Woof. Looks like Penn State has hired Bill O'Brien as the next football coach, making O'Brien the second hire in roughly six hundred years. Hyperbole aside, I've been all around the blogosphere today and I cannot find any positive reactions to the hire. This is troubling for Penn State's football future, both immediately and down the road.

Dave Joyner and the rest of the search committee down there had two choices:

  1. Appease the fan base and hire someone with ties to the Penn State program, like Tom Bradley
  2. Sever all ties with the past coaching staff and start anew
It looks like they went with the latter. It's clear what their motivations were - the cloud hanging over Penn State is immense, and the sooner they could purge the better. But was that the best option to actually win games and preserve the program? On first glance, that answer is no. Here's why, via LaVar Arrington (former linebacker, radio show host in DC) via Twitter:
Screen_shot_2012-01-06_at_5
Wait, sorry. This one:
Screen_shot_2012-01-06_at_5

This guy isn't the minority. Penn State alumni are pissed, and there's not a lot anyone in the administration can do about it now. The fanbase is incensed, and one of the key reasons is that this O'Brien guy has no ties to Penn State or the legendary JoePa coaching tree. Sound familiar?

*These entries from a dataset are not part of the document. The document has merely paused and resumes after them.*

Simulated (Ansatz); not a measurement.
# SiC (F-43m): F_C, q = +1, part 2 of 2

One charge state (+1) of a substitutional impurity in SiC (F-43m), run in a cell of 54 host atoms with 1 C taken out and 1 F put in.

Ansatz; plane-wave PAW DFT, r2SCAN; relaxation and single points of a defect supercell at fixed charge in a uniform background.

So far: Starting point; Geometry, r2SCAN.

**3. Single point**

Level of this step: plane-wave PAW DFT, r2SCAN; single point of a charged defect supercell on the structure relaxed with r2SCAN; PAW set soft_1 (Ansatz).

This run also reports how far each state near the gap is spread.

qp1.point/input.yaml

Seriously, can anyone think of any examples of a tradition-rich program with a legendary former head coach that went off the grid for a hire? How did it turn out? Why did it turn out that way? Did the alumni have anything to do with it?

I'm not saying the situations are that similar or that the reason Rich Rodriguez didn't succeed was the lack of alumni support. But that couldn't have helped him, right? Anyone who slogged through Three and Out or followed the news at all since 2008 knows that Rodriguez wasn't exactly welcomed. That had to have some kind of impact, right? So the Penn State administration has basically done the same thing to their alumni network - and some influential alumni are already sounding off, abandoning their alma mater 24 hours after the hiring broke. Arrington has influence and a loud microphone to make his views apparent. More will follow.

I'm sorry. This whole thing just screams Rich Rodriguez to me. I hope for the sake of Penn State football that I'm wrong. So let's say O'Brien wins. He'll win people back. That's the great thing about winning. But if he doesn't, at a school like Penn State, I'd say he's got about a three-year leash. What happens if he doesn't win and gets fired? Penn State's administration has two options:
  1. Go back to its roots, hiring a former Penn State coach or someone with ties to the program. Restoring tradition.
  2. Hire another outsider and risk the ire of its fanbase/LaVar Arrington again.
Doesn't this put them right back where they started? I know I'm assuming a lot of negatives, but Penn State has to be worried that they have no contingency plan if O'Brien doesn't succeed.

As a fan of college football, the Paterno/Sandusky scandal has been horrendous, and as a fan of humanity, Sandusky's alleged actions have been scarring to the very core. I hope PSU can get past this - they will, eventually. There's an old Onion article about healing and winning that kind of goes along with this - link here.

So, Penn State, I'd suggest at least trying to support your new coach. Bad things happen if you don't.

And Coach O'Brien, this is all you can do right now - please don't try any Josh Groban.